Sunday, September 30, 2007
The Worst Best Season
Another season has come and gone and while Giants fans everywhere will probably remember 2007 as the season Barry broke Hank's record, I will think of one other Giant who had to endure what may have been the most frustrating season for a player ever.
I'm talking about Giants ace Matt Cain and his 7-16 record. That's right, 7-16 and I called him the ace of the staff. Cain led all Giants full-time starters in ERA (3.65), innings pitched (200), strikeouts (163), WHIP (1.26) and was second in opponent's batting average (.235).
In 2007 Cain established himself as not only the top arm on a staff full of quality arms, but one of the best pitchers in the game. It's just a shame many people will take a look at that win-loss record and dismiss this year as a failure.
Last year, in what many call Cain's "breakout" season, he wasn't this good. In just under ten fewer innings in 2006 Cain allowed nine more runs, four more home runs and eight more walks with an ERA half a run higher than his 2007 mark.
Cain ranked 10th in the NL and 20th in all of baseball in ERA in 2007. Not a single pitcher in the top 50 had more losses than Cain's 16 or fewer wins than Cain's 7. In fact only Baltimore's Jeremy Guthrie, with his 7-5 record, even matched Cain's season total for wins.

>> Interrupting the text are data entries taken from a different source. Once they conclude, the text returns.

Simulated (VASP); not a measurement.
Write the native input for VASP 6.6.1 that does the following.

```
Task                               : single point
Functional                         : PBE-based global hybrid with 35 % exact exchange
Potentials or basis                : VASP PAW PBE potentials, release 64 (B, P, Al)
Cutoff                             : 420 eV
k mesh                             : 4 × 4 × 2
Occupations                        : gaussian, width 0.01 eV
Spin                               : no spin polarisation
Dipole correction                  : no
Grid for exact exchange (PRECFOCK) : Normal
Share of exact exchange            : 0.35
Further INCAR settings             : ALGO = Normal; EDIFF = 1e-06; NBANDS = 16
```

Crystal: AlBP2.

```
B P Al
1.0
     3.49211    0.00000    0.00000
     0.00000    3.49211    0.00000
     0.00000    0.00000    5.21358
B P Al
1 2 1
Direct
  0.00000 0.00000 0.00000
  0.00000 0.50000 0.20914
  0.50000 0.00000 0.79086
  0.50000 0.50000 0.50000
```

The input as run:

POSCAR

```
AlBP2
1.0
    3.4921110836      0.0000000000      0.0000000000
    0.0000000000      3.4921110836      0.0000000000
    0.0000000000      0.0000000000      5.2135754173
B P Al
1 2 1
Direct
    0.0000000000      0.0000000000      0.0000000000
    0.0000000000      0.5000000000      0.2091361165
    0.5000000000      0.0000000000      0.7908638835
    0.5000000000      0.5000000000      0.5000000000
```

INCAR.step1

He was also ranked 5th in the NL in hits allowed per nine innings with 7.79 and opponents batting average, meaning he wasn't hit hard. In fact the only thing he really struggled with all year was his command as he led the league with 12 wild pitches and walked 3.56 batters per nine innings.
Of course anyone who watched as much of Cain as I did this season knows that a lot of that had to do with him trying to be too fine, knowing he was going to get little or no support from his team.
Five times Cain left the game with a lead of two runs or more only to see his bullpen give it up and cost him a win. Each time Cain pitched into at least the 6th inning, and four of those times he took the lead into the 7th or later.
Seven times Cain gave up two or less earned runs in a start, and lost. In one early-April stretch Cain allowed three earned runs in 29 innings pitched over four starts and finished with a 1-1 record. The one win, a complete game effort by Cain which the Giants won 2-1.
For the year the Giants and their anemic offense only gave Cain 3.20 runs of support per start. Meanwhile teammate Noah Lowry received 4.70 runs of support on his way to a team-high 14 wins. Lowry had an 87/87 strikeout-to-walk ratio, Cain's was 163/79.
The numbers are ridiculous, but what was most impressive about Cain's season was how well he handled the lack of support. He never let up and actually got better as the season dragged on. Imagine how easy it could have been for him to mail it in and let his frustration get the best of him, but that never happened.
Only once over his last 12 starts dating back to July 28th did Cain allow more than three earned runs and that perseverance paid off as he won four games in that stretch, including three in a row in August.
Looking forward to 2008, I am very excited to see what Cain can do and I wouldn't think twice about naming him as a serious contender for the Cy Young award as soon as next season.
Next up for Cain will be his 23rd birthday which he'll celebrate on Monday, and I can't think of anyone who deserves a few gifts more than he does.